Six months after the U.K. voted to quit the European Union, there's increasing uncertainty about the impact on the hedge fund industry.

The British government has yet to trigger Article 50, which will set a two-year clock for U.K. institutions to disentangle themselves from the E.U. It's still unclear what that will entail for U.K.-based hedge fund operators, as well as non-U.K. man­agers with operations in London. U.K.'s Brexit czar, David Davis, suggested on Dec. 1 that Britain would consider making pay­ments to the E.U. to ensure continued access for U.K. business­es — similar to arrangements Israel, Norway and Switzerland have with the union.

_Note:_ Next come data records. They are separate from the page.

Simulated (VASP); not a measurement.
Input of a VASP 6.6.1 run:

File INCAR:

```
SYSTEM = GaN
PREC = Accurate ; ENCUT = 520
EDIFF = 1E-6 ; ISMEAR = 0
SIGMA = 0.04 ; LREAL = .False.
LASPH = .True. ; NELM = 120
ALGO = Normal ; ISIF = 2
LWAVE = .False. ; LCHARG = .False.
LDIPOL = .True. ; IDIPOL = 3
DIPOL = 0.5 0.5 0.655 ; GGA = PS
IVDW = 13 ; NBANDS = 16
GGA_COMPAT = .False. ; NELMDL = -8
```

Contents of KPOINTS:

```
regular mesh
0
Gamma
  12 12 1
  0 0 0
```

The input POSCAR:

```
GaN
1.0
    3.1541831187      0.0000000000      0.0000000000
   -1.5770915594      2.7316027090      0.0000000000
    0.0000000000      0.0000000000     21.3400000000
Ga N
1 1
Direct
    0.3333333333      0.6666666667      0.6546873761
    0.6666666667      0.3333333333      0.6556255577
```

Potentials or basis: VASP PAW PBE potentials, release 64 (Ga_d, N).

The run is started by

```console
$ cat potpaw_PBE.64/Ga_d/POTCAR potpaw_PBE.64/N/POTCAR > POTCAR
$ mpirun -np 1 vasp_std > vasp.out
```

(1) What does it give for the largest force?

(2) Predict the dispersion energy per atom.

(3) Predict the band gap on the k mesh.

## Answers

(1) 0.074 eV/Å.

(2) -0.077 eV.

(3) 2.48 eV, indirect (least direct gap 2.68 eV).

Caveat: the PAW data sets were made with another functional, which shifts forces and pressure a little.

If the U.K. were to lose such access, hedge fund managers could be cut off from investors on the Continent. To maintain their marketing "passports" under the E.U.'s Alternative Invest­ment Fund Managers Directive, U.K. fund operators would have to establish investment-management or risk-manage­ment operations in other parts of the E.U., such as Ireland or Luxembourg, said hedge fund lawyer Lucy Frew, a partner at Walkers.

In a survey released Dec. 9, Preqin found that 70% of U.K.- based managers have no intention of relocating operations. The U.K. is home to 63% of the hedge fund firms in the E.U. and 80% of hedge fund assets, according to Preqin.